February 5, 2008 in Nation/World

World in brief: Kenya lifts ban on live TV

The Spokesman-Review

Kenya said violence over disputed elections had eased enough to lift a monthlong ban on live television broadcasts, while the country’s political rivals sat down for new talks Monday.

The fighting has killed more than 1,000 people and made 300,000 homeless since the Dec. 27 presidential election, which foreign and local observers say was rigged. Protests have deteriorated into ethnic clashes, with much of the anger aimed at President Mwai Kibaki’s Kikuyu tribe, long resented for dominating politics and the economy.

“The live coverage ban was lifted because the security is better,” government spokesman Alfred Mutua told the Associated Press.

Oranjestad, Aruba

Holloway-related taping admissible

A hidden-camera interview with a Dutch student saying missing teenager Natalee Holloway was dead and that he had a friend dump her body at sea is admissible in court, the chief Aruban prosecutor said Monday.

The tape, which was first broadcast Sunday on Dutch television, has appeared to spur the investigation: Authorities in the Netherlands searched two homes Monday where the Dutch student – Joran Van der Sloot – has lived.

In the secret recordings, Van der Sloot said Holloway, 18, was drunk and that she began shaking and slumped down on the beach as they were kissing in May 2005.

“Suddenly she started shaking and then she didn’t say anything,” Van der Sloot said in Dutch, adding that he did not kill her. “I would never murder a girl.”

Buenos Aires, Argentina

Man says he took heart, church relic

A man arrested on suspicion of stealing a revered 19th- century bishop’s heart from an urn in a monastery confessed to taking the religious relic and tossing it in a trash can blocks away, a prosecutor said Monday.

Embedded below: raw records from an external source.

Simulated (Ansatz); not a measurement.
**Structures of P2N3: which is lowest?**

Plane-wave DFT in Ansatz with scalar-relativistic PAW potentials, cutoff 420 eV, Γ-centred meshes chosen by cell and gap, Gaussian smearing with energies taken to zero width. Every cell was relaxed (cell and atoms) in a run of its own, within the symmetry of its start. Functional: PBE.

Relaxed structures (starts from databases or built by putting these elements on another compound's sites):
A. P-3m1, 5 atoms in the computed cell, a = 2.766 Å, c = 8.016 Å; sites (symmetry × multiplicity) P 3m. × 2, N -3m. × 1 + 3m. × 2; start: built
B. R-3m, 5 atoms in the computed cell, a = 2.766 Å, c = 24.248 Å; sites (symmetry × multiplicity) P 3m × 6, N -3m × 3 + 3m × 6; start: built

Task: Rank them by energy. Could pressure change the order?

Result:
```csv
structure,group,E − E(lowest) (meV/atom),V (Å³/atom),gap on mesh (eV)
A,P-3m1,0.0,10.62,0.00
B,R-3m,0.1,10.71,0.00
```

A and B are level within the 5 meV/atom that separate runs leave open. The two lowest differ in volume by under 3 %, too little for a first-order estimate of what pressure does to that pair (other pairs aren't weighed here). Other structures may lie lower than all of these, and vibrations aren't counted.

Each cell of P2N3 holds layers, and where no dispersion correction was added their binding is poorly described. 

Gemian Jasani, the only suspect detained in the case, was arrested a day after the Jan. 20 theft of the heart of Roman Catholic clergyman Mamerto Esquiu in the northwestern city of Catamarca. The friar’s heart has not been found.

Born in Catamarca in 1826, Esquiu entered the monastery at a young age and was ordained a Catholic priest in 1848. Esquiu died in 1883. When his body was exhumed for an autopsy shortly thereafter, church authorities said his heart showed no signs of decomposition. It was removed and given to the monastery where he began his religious studies.